The project is in model theory (mathematical logic), which concerns the expressibility in logical languages of properties of mathematical structures (e.g. graphs, groups, rings). Model theory aims to identify borders between `tame' and `wild' objects in mathematics, and to pin down abstract notions of independence and dimension and understand the geometry of `definable sets' in a structure, often with wide-ranging applications. This project focusses on classes of finite structures (e.g. the class of all finite fields), and on the `ultraproduct' construction which converts a class of finite structures to an infinite `pseudofinite' structure' which inherits properties of the class and is amenable to model-theoretic methods, with applications for the finite structures. Key objectives include:
(i) proving a trichotomy for pseudofinite geometries -- they should be `trivial', `group-like', or `field-like';
(ii) developing current concepts from abstract model theory for pseudofinite structures;
(iii) identifying first order properties of pseudofinite groups, and constraints on their possible quotients;
(iv) finding links between the model-theoretic `independence theorem', Gowers' notion of `quasi-random groups', and the Szemeredi regularity theorem in graph theory.
(v) model theory of finite ordered structures, and links to finite model theory.

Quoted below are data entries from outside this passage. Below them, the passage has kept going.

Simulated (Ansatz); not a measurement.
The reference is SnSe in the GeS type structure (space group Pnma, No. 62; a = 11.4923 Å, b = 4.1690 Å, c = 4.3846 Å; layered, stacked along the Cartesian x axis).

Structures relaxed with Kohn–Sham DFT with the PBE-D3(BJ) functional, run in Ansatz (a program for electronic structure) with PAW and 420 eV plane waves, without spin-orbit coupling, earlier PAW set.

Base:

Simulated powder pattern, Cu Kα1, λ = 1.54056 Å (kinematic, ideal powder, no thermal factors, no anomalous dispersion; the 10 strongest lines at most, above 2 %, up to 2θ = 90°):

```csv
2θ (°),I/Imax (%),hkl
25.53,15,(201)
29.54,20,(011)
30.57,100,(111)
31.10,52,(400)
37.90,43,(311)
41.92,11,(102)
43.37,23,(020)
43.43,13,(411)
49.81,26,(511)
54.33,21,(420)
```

To support his future academic research career, the Fellow, Garcia, will receive training through research in the model theory groups in Leeds and (through a secondment) Lyon. There will be knowledge transfer to Garcia of expertise in model-theoretic algebra of Leeds and Lyon, and Garcia will also build knowledge of finite model theory and its computer science applications. He will receive complementary training in many research skills (including outreach), and will transfer to Leeds expertise he has gained in the excellent model theory groups in Berkeley and Bogota, while deepening EU-Colombia mathematics links.